Abstract
State databases offer researchers the opportunity to conduct research using data collected by states. These databases contain financial, demographic, and accountability data. Accessing and acquiring data from these repositories, though, can offer challenges to scholars interested in conducting research. This brief describes the type of data collected by states, how to acquire this data, and includes potential limitations when using this data. Special consideration is given to concerns regarding acquiring state information on smaller populations of students, especially students identified as gifted and talented.

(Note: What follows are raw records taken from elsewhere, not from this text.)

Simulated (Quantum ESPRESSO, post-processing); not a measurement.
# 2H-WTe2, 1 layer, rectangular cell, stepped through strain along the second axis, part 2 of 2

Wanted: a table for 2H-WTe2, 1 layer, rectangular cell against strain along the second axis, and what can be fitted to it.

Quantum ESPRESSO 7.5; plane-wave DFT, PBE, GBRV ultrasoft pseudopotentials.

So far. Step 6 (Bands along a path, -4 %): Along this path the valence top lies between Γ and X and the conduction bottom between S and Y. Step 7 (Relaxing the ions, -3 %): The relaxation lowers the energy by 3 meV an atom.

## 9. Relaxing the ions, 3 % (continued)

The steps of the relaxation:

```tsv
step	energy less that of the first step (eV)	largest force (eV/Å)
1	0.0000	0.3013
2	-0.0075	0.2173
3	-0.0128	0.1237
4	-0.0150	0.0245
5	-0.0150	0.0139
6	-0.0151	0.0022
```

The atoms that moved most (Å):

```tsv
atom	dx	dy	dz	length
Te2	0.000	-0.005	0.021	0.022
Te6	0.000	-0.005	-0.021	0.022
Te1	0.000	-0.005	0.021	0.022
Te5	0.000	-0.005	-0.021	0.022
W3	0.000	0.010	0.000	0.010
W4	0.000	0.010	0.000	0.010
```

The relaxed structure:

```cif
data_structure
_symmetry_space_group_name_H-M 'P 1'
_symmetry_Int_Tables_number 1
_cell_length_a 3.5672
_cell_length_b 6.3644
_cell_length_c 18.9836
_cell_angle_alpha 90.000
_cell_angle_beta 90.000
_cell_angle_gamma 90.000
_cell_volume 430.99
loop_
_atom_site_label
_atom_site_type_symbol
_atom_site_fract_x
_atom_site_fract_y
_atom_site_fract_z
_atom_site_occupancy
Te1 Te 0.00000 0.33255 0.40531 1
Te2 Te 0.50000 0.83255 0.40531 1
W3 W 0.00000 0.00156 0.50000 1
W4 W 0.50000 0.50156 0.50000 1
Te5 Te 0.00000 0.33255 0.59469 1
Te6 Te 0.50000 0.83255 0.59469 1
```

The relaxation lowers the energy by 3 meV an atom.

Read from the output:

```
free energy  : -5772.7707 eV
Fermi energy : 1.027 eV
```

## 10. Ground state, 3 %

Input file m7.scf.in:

At times, the greatest difficulty of conducting research is collecting data. By using data collected by state education departments, researchers can let others shoulder much of the hard work. A wealth of education data already exists in state data repositories, often referred to as administrative data. States require school districts to report student enrollments, district spending, and a plethora of other information to state agencies. Commonly, this information sits in spreadsheets housed in a state’s education department.
Researchers in gifted education may be particularly interested in data that are collected by state education departments. For example, a significant amount of research in gifted education focuses on equitable representation in gifted education programs (Goings & Ford, 2018; Hodges, Tay, Lee, & Pereira, 2019; Hodges, Tay, Maeda, & Gentry, 2018; Peters, Gentry, Whiting, & McBee, 2019). Demographic information used to calculate rates of representation is one example of the data collected by state education departments. State mandates and laws govern what data are collected by each state.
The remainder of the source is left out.